Comparing the kinetic energies among a solid sphere, a cylinder and a hoop

[hidemi]

Homework Statement

A solid sphere, a solid cylinder, and a hoop all have the same mass and radius. Each are sent down identical inclined planes starting from rest. Their kinetic energies at the bottom of the incline are Ksphere, Kcylinder, and Khoop. Which of the following is true?

a. Ksphere > Kcylinder

b. Khoop > Ksphere

c. Khoop > Kcylinder

d. Kcylinder > Khoop

e.No answer above is correct.

The answer is e,

Relevant Equations

KE = 1/2 * I* ω^2

I did the question as attached, so I think A and D are correct but the given answer is E.
Where am I wrong? Thanks.

 

[PeroK]

What do you think kinetic energy means in this question?

 

[Steve4Physics]

Where am I wrong? Thanks.

In addition to the other replies:
- you have ignored the translational kinetic energy ($\frac 1 2 mv^2$);
- you have overcomplicated a simple problem - no formulae/maths are needed.

 

[haruspex]

- you have ignored the translational kinetic energy ($\frac 1 2 mv^2$);

In the working, the motion is treated as rotation about point of contact, so includes linear.

 

[TSny]

Did you mean for this to be $\omega \, ' ^2 = \omega^2 + 2\alpha \theta$?

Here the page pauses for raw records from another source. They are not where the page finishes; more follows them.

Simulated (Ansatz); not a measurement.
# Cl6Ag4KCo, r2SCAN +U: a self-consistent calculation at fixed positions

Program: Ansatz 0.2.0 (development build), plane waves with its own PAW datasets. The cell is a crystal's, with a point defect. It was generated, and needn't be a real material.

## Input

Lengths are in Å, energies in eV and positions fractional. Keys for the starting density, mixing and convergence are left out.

Note in particular the squares on the angular speeds.

[Edit: the above is to help you identify your mistakes. As @Steve4Physics noted, no calculation is actually necessary to answer the question.]

 

[haruspex]

I might be missing something, but I would think about conservation of energy.

Certainly, but it is also useful for the OP to identify the error in the approach used.

 

[Steve4Physics]

In the working, the motion is treated as rotation about point of contact, so includes linear.

You're quite right. I should have read the given solution properly!

 

[hidemi]

Thanks for all your comments! I need some time to think about it.

 

[JLT]

The same starting potential energy turns into the same kinetic energy at the bottom: Ksphere = Ksolid cylinder = Khoop; K = K = K, they all have equal energies. same mgh → same kinetic energy

they do have different translational and rotational velocities due to their different I's:
https://en.wikipedia.org/wiki/List_of_moments_of_inertia
Larger I = more difficult to rotate.
Larger I's = more of that Kinetic energy is sucked into rotational motion rather than translational motion. The hoop rotates more slowly, but the total energies are the same.

 

[haruspex]

they do have different translational and rotational velocities due to their different I's:
https://en.wikipedia.org/wiki/List_of_moments_of_inertia
Larger I = more difficult to rotate.
Larger I's = more of that Kinetic energy is sucked into rotational motion rather than translational motion. The hoop rotates more slowly, but the total energies are the same.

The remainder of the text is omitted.